- The Washington Times - Sunday, January 16, 2011

The nation’s top law enforcement official Sunday described the shooting earlier this month of an Arizona congresswoman as part of a “senseless rampage” that reminds all Americans that “our long struggle to end suffering, to eradicate violence and to promote peace” continues 40 years after the assassination of Martin Luther King Jr.

Celebrating what would have been King’s 82nd birthday during a speech at the Ebenezer Baptist Church in Atlanta, Attorney General Eric H. Holder Jr. said as the nation mourns for those who were lost and prays for those now fighting to rebuild their lives, “let us recommit ourselves to carrying on Dr. Kings work and to honoring the values that were at the center of his life: tolerance, nonviolence, compassion, love and, above all, justice.

“Here, in the church that Rev. King called his home, and in houses of worship across America — his spirit lives,” Mr. Holder said. “His memory continues to inspire us. His legacy continues to guide us. And his words still have the power to teach and to comfort us.”

Mr. Holder said that throughout King’s life — even in times of difficulty and despair, and of anger and anguish — he kept faith with these values.

“Now, we must have faith in their power — not only to heal fresh wounds and long-standing divisions, but also to fuel tomorrows progress,” he said.

Mr. Holder, the first black to hold the office of attorney general, was among several high-ranking officials who accompanied President Obama to Arizona last week after the assassination attempt of Rep. Gabrielle Giffords, Arizona Democrat, who was shot in the head outside a Tucson supermarket. He also went with the president to the funeral services of Christina Taylor Green, one of the six people killed in the rampage.

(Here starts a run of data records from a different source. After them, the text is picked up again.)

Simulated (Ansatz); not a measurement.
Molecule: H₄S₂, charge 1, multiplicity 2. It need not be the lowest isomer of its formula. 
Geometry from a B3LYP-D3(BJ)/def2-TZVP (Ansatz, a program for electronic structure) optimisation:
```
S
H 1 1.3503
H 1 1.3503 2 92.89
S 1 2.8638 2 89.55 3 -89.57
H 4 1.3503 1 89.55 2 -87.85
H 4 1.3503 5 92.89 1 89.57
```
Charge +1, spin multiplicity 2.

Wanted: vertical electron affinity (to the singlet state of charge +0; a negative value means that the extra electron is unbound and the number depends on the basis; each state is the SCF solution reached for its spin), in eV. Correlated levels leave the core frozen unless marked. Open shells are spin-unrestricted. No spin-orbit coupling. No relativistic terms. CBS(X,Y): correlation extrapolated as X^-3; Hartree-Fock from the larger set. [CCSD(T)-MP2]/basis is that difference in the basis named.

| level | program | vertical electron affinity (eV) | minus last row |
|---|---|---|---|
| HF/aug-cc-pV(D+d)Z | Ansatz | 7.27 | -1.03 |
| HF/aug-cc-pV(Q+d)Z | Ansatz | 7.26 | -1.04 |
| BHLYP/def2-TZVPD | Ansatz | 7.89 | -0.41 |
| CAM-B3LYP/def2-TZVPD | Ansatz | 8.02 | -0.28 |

Mrs. Giffords, who remains in critical but stable condition, was shot in the head at point-blank range as she met with constituents. She has shown encouraging signs of recovery.

Suspect Jared Loughner, 22, faces five federal charges and a possible death sentence in the fatal shooting of U.S. District Chief Judge John M. Roll and Gabriel Zimmerman, a 30-year-old aide to Mrs. Giffords, and the attempted murders of Mrs. Giffords and her aides Pamela Simon and Ron Barber.

Federal law does not have jurisdiction over the other killings and shootings, but state authorities have promised to charge Mr. Loughner with those crimes in state court. Those charges would include the killings of Dorothy Morris, 76, Dorwin Stoddard, 76, Phyllis Scheck, 79, and 9-year-old Christina.

During his Sunday speech, Mr. Holder said Americans needed to look on their country much as King did, seeing both its “history of imperfection and its future promise; working on both its weaknesses and its strengths; appreciating both its challenges and its infinite opportunities.

“To be sure, we still have problems to solve. We have obstacles to overcome. We have not reached the end of the road that Dr. King told us we must travel. And we have a dream that — still — has not been fully realized,” he said. “But we also have cause for optimism. We have signs of encouragement all around us.”

Mr. Holder, who previously served as a superior court judge in D.C., a U.S. attorney and deputy attorney general, said all Americans have the power, the capacity, to improve the world and that each also has the responsibility, the duty, to do so.

“No matter what form our service takes, the work of helping one another and of improving the world that we share always begins the same way: with an act of love; with an act of hope; with an act of faith,” he said.

The attorney general said that 43 years ago — in the final year of his life and the month before his killing — King delivered what would be his last sermon at the Ebenezer Baptist Church. On that day, he said, King told his congregation to have strong faith, strong enough to weather the storms of disappointment that were coming.

“The faith and the storms that Dr. King spoke of decades ago … remain with us today,” Mr. Holder said. “And I believe that our faith — both in the divine and, critically, in each other — will allow us to transcend todays fears, to bridge todays divisions, to overcome todays sorrows, to feel the healing comfort of Gods hand upon us, and to find strength in Dr. Kings enduring assurance that, everywhere and always, ‘God is there.’ God is there.”

“To that, let me say, simply, ‘Amen,’” he said.

King was assassinated on April 4, 1968, in Memphis, Tenn. James Earl Ray was convicted in the killing on March 10, 1969, after entering a guilty plea to avoid a jury trial and the death penalty. Sentenced to a 99-year term, he died in prison of hepatitis on March 23, 1998.